The go-ahead has been given for the world’s biggest offshore wind farm to be built just 80 miles off the Yorkshire coast. The scheme will see 400 turbines spaced over 430 square miles and will cost taxpayers £10.5 billion in subsidies, but it will only supply 2.5 percent of Britain’s energy needs – on a good day.
Ed Davey, the Liberal Democrat Energy Secretary, has granted planning permission for the scheme to be erected on Dogger Bank in the North Sea, saying: “Making the most of Britain’s homegrown energy is creating jobs and businesses in the UK, getting the best deal for consumers and reducing our reliance on foreign imports. Wind power is vital to this plan, with £14.5billion invested since 2010 into an industry which supports 35,400 jobs,” the Daily Mail has reported.
When complete the wind farm, known as Creyke Beck, will be twice the size of the London Array, the world’s current largest wind farm. And it could grow even bigger if nearby Dogger Bank Teeside is also given the go-ahead.
Currently, there are 1,200 wind turbines in British waters, but the government has indicated that it would like to see this increased to 3,000 by 2020. However, the Royal Academy of Engineering has calculated that each turbine built offshore costs taxpayers an extra £300,000 a year in public subsidies.
The building costs for Creyke Beck are expected to amount to £8 billion, to be borne by Forewind, a consortium made up of energy companies SSE, RWE, Statkraft and Statoil. But inclusion in the government’s subsidy program ‘Contracts for Difference’ would see the companies granted a fixed price for the energy they generate, guaranteeing them payment of £10.5 billion over 15 years, amounting to £700 million a year.
The decision on whether or not to include Creyke Beck within the Contracts for Difference program won’t be made until 2017, and will be the decision of whoever is Energy Secretary at the time. Forewind has indicated that it will not start construction unless the wind farm is included in the scheme.

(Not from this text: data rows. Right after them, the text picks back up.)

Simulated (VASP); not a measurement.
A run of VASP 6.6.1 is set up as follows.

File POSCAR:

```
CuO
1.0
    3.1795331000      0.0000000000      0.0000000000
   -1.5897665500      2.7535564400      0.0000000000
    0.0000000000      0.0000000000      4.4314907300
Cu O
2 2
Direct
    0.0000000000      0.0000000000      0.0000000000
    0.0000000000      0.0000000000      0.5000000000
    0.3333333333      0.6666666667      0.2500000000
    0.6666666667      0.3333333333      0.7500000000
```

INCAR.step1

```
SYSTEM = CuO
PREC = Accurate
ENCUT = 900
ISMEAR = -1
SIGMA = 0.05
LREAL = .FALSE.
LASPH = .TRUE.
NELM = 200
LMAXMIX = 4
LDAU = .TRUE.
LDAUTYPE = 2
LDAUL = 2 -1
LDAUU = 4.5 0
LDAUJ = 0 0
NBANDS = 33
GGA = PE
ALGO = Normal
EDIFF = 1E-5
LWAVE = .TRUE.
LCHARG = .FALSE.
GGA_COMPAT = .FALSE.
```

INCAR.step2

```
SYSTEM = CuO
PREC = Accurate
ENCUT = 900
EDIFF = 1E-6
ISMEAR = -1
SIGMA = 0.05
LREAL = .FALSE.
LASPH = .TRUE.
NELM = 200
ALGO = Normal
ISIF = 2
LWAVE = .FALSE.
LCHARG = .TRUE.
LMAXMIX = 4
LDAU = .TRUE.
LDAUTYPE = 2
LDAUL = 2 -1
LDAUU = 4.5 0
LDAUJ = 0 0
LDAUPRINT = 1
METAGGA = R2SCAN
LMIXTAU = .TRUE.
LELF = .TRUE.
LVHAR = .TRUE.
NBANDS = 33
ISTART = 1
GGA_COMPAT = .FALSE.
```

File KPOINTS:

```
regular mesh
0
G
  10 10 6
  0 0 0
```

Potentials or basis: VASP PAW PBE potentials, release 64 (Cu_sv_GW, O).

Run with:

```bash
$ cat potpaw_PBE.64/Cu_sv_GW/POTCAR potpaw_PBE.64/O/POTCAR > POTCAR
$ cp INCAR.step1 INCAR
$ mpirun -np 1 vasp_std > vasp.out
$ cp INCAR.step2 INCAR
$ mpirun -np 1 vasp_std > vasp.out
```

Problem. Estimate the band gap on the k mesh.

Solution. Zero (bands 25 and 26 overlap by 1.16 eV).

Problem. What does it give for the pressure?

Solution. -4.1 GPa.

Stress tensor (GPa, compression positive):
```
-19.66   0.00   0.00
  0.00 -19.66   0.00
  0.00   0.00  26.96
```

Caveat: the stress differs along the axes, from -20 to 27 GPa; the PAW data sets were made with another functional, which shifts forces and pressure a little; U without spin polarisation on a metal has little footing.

But industry experts have warned that the size of the scheme is so large that it could disfigure the British economy. “The Creyke Beck offshore wind farm would receive about £700million a year, and all drawn from consumer bills,” said Dr John Constable, director of Renewable Energy Foundation.
“Additional energy costs on this scale will affect the course of British economic history, and not for the better. The last time public subsidies on this scale were directed towards a single industry it was called British Leyland [a failed part-nationalised car company]. Arguably, not a good omen.”